Referring to FIGS. 5 and 6, boiler feed water is passed to the boiler 240 from the water tank 354 in the second unit 300 to the first unit 200 by the boiler feed coupling 358. The second unit 300 has a pilot or leading truck 316 and a trailing truck 324 with eight wheels 318, 322 each. Excess steam from the condenser 360 can be recycled to the boiler 240 by the coupling 374 for preheating the boiler water. Around 25,000 gallons of water can be carried in the tank 354. The steam driven generator 352 produces alternating current (AC) electricity, e.g., in 60 cps in a range between 0 and 1300 volts, for firing the transformer/generator for the electric furnace 242 by passing the electricity back through the electrical line coupling 359. The superheated steam passing through the generator 352 can be partially diverted for reheating the water flowing to the boiler 240. The exhausted steam from the generator 352 passes to the steam condenser 360 and is cooled with recycled water in coiled piping fed by pump 362 with water from the water tank 354. The water tank 354 can be replenished by utilizing the water supply port 364, located on top of second unit 300, at a train stop.

The locomotive 100 has a steam whistle 266 located on top of first unit 200. A set of direct current (DC) storage batteries 268 are positioned below the electric furnace 242 to supply additional electricity. Transformers are in place for conversion of AC current from the generator 352 to energize the storage batteries 268 and to convert the battery current for use to fire the furnace 242. The electrical power derived from the generator 352 and the storage batteries 268 can power the electrical system in the following cars. The first unit 200 and second unit 300 can operate by pulling passenger cars and freight cars with car couplers, and can supply compressed air produced by the air compressor located in the second unit 300 through air hoses. Conservation of heat in the piped system and around the boiler and water tank can be improved by adequate insulation.
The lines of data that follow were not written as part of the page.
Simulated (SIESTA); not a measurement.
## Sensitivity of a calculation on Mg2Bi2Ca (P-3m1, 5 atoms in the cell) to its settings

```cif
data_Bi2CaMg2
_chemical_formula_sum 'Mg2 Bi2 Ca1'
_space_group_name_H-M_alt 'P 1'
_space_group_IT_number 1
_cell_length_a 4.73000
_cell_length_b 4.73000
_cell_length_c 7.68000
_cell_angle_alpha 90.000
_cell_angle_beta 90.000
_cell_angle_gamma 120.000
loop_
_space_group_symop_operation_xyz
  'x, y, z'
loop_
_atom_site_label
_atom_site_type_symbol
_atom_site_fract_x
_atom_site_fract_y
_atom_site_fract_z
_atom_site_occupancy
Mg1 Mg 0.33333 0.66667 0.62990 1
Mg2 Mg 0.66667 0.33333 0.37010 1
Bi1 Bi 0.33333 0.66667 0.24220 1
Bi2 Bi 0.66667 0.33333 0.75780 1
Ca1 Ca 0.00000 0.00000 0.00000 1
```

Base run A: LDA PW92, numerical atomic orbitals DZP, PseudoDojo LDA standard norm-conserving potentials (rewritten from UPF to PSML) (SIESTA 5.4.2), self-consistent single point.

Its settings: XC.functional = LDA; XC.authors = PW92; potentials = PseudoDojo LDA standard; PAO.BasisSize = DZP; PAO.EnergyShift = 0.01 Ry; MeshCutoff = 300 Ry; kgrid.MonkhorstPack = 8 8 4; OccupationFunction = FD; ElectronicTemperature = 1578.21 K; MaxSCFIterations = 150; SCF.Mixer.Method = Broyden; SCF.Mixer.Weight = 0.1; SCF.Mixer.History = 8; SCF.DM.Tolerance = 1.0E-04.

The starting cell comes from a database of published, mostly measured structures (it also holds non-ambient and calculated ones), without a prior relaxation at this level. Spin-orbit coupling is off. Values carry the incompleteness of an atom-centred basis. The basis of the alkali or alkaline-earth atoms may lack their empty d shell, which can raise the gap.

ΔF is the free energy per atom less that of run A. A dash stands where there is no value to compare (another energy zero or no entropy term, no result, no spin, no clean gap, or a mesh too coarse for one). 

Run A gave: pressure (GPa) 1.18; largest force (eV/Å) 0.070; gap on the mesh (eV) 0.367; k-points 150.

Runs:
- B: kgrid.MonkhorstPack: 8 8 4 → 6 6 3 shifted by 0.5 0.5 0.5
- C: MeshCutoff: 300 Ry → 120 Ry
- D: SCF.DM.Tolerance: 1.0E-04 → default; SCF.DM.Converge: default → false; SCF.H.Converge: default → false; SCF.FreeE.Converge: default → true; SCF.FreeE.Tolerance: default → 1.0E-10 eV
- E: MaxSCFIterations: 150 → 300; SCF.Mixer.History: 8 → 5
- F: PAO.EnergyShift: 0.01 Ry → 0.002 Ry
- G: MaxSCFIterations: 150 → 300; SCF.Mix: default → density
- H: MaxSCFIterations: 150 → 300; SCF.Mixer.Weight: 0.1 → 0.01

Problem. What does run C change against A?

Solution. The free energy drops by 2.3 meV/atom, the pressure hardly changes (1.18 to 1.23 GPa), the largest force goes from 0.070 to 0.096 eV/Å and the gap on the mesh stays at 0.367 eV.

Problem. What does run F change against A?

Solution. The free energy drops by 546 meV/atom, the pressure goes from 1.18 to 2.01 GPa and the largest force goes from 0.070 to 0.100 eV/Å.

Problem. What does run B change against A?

It can be seen that the present invention permits the operation of an electrically fired steam driven locomotive 100 powered by an onboard steam driven generator and regulated by a computer system and the operators. There is no need for extra motors on axles.

An integral part of the electrically fired steam locomotive is the onboard telecommunications system that permits the operators of the locomotive 100 to have advance warning of occurrences at remote locations, such as track problems or the like. Other warning systems for detecting and automatically stopping the train when the system detects an adverse situation, such as an obstacle on the tracks proximate the train, can also be used. The electrical energy produced by the remote electrical generating station(s) electrically interconnected to the locomotive 100 is used to recharge the storage batteries 268 in the first unit 200 of the locomotive 100. The power generated by the storage batteries 268 drives the locomotive 100 and any trailing train cars.

Consider that the resistance against which the locomotive 100 moves along a railway at a particular velocity of V feet per second is R. The rate at which energy is expended by the locomotive 100 is RV This is the rate at which energy needs to be supplied to the locomotive 100 after deducting all losses due to transmission from the source of power. The rate at which work is done on a particular axle of the locomotive can be measured by the product of the torque or turning moment exerted on the axle by the steam generator (which is electrically fired, in the above), and the angular velocity of the axle in radians per second. Train resistance includes journal friction and friction of engine machinery, wind resistance, resistance due to gradients, resistance due to miscellaneous causes, resistance due to acceleration, and resistance due to curves.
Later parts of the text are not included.